With chapters 7-14 Hagner discusses the Gospels themselves, exploring such topics as the historical reliablity of the Gospels, the origin of each of the Gospel, various historical methods of interpretation, the Synoptic Problem, etc. Because I was sick when I read the remainder of part 2, this review will highlight a few points.
Markan Priority and Q
Hagner follows the majority of Synoptic scholars in agreeing that Mark was the first of the Gospels to be written, from which Matthew and Luke both relied on for their Gospels. While I tend to agree with Markan priority, I do not hold to Q as a source-be it written or oral-from which Luke and Matthew relied upon for their writings. In his chapter on the Synoptic Problem, as well as the chapters on Matthew through Luke, Hagner does helpfully discuss the various theories that have been put forwarded as possible answers to the Synoptic Problem. This is helpful for the reader in drawing his or her own conclusions on this debated matter of composition.
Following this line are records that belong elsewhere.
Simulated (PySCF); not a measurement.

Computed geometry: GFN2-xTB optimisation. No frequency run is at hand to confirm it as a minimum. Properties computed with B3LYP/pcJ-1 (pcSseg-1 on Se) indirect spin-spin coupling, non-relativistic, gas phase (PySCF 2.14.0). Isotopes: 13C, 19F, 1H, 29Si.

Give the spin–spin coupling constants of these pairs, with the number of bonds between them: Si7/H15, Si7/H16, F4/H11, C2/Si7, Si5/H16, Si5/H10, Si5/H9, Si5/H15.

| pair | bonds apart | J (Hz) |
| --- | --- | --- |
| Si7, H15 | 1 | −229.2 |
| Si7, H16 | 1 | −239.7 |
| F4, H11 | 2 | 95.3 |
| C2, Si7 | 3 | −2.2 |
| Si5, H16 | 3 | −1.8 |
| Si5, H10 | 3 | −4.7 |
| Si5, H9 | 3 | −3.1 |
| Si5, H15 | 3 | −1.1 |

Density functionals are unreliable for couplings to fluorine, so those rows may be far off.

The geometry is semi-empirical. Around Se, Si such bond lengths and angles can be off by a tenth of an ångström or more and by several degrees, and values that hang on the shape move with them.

One of the things that I find to be most helpful for a classroom or possibly Sunday school setting are the sizes of the chapters. Each chapter is short enough to cover in one sitting, thus allowing one to cover one a chapter a week or a class period. But the relatively short chapter size does not take away from the content of each chapter. Each chapter is informative and interacts with all of the key theological, historical, and interpretative issues you would expect to find in most critical studies and commentaries on the Gospels. And to top it off, the bibliographies at the end of each chapter are complete and can serve as a great launching pad for further in-depth studies.
I am convinced that Hagner’s New Testament Introduction is a must have for any serious student of the New Testament. It is one of the best NT Intros to come along in a number of years, and I hope that it gains the readership that it deserves. While it may be too big in size for a one semester NT Intro class, it should be consulted nonetheless!